This is Not a Shofar

This is Not a Shofar

As I sat in a synagogue on Rosh HaShanah, I was disappointed that there would be no Avinu Malkenu and no Shofar. But in there was a lesson. Sometimes you don’t get what you expect, not on the holiday, and not during the year. I didn’t get to hear the shofar on the first day, Hagar did not get to remain with Abraham as she expected, and Hannah did not get a child when she expected it. And one must learn how to handle it when events do not meet expectations.
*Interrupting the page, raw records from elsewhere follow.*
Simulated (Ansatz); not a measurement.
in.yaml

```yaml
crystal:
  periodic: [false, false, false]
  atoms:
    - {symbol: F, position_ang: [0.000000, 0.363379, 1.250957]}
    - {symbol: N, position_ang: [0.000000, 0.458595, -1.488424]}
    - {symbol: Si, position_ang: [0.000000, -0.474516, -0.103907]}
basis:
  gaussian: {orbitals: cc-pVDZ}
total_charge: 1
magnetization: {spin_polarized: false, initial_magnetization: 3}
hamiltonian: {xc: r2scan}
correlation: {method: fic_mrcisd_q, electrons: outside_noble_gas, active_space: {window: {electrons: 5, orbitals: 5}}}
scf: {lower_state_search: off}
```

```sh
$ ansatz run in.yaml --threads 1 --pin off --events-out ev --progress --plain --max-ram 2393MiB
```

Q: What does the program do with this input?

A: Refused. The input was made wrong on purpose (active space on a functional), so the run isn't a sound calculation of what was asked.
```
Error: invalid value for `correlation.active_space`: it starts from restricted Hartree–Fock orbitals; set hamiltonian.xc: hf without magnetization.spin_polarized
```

As I sat there, I wondered whether it was an accident that Rosh Hashanah and International Talk Like a Pirate Day (ITLAPD) both occured on September 19, this year? No, I say. There must be a hidden meaning in there. Rosh Hashanah, with its apples and honey in America, weanings, stories of Hannah, Isaac, and Samuel, and new years greetings, and ITLAPD, with its pirate-abonics… what is the deeper meaning? Yes, there are those who write that there were a handful of famous Jewish pirates after the Spanish Inquisition, among them Moses and Abraham Cohen Henriques, Sinan (Barbarossa’s second in command), Jean Lafitte (some biographies assert that his wife was a Danish Jew and that he was raised by his Jewish grandmother who suffered under the Inquisition) and Rabbi Samuel Palache. But that gets me nowhere. And then it dawned on me. It is the pirate word, “Arrrhhh.” Arrhhh means Hineni, Arrrhhh means “look at me, here I am.” We have made it another year. And that must be the lesson. Samuel Palache went from being involved in the privateer industry to becoming a rabbinical leader of the post Inquisition Dutch Jewish community. Teshuva is possible at any point. “Arrhhh” lets us celebrate that we made it another year, and we can look forward to another one. So, Avast ye mateys, and have a sweet new year.